Simultaneous Locating of First and Last Numbers in a String 23

I was initially debating whether to give this post a more pragmatic title, such as “Extracting Phone Numbers from a String”, that being one of the more common practical applications for the techniques outlined here.

However, the extraction of phone numbers (I’m referring here to that type which employs some form of delimiter, e.g. 1-800-12345, and not that which comprises a non-delimited numerical string, e.g. 180012345, there existing already well-documented formula techniques for the extraction of the latter – although of course the set-up given here will work for those as well) is certainly not the only use for this method, and so, in the end, I chose to go with a less restrictive, more theoretical title.

Indeed, there may be many situations in which we are faced with the problem of determining the positions of both the first and last numbers in a string, most likely with a view to extracting the substring enclosed within those two boundaries.

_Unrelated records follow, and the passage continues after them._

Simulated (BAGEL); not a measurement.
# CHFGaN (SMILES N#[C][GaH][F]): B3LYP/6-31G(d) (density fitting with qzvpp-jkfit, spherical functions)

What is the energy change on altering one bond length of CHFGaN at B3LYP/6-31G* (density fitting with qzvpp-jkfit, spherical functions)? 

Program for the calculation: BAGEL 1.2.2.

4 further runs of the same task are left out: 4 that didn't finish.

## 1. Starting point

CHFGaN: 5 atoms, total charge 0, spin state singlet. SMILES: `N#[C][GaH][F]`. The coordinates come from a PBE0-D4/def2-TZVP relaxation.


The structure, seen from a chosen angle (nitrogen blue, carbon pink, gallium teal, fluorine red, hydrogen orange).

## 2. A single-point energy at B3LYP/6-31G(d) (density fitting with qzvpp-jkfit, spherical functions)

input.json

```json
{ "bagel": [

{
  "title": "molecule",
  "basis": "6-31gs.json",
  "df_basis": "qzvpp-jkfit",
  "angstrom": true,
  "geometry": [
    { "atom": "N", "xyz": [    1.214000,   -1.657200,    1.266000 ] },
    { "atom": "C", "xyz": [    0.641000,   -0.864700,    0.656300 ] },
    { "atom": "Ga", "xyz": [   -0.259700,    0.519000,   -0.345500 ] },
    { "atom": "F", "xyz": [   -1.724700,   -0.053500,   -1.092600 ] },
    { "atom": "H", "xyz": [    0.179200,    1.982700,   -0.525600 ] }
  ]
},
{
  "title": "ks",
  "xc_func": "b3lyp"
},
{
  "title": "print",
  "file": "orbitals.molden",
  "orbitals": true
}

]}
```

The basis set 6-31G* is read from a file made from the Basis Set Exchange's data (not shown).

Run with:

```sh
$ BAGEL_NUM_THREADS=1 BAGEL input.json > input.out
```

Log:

However (and this is the reason I mentioned delimited phone numbers as an example), unless the desired extraction is made up entirely of numerics we will be unable to apply the usual constructions at our disposal. And attempting to salvage such an approach by first performing one or more substitutions to remove any delimiters from the string would, in most cases (and certainly if the positions of those delimiters are variable), only lead to further complications.

I should first point out that this post deals exclusively with the case in which the desired extraction is the only substring which contains numerics within the string. Of course, this is a prerequisite if we wish to employ a solution, as here, which locates the first and last numerics within that string.

The solution which I will be demonstrating is the following:

=MID(A1,MIN(FIND({1,2,3,4,5,6,7,8,9,0},A1&1/17)),1+MMULT(MATCH("*",T(1/(1+MID(A1,ROW(INDEX(A:A,1):INDEX(A:A,LEN(A1))),1))),{1,0}),{1;-1}))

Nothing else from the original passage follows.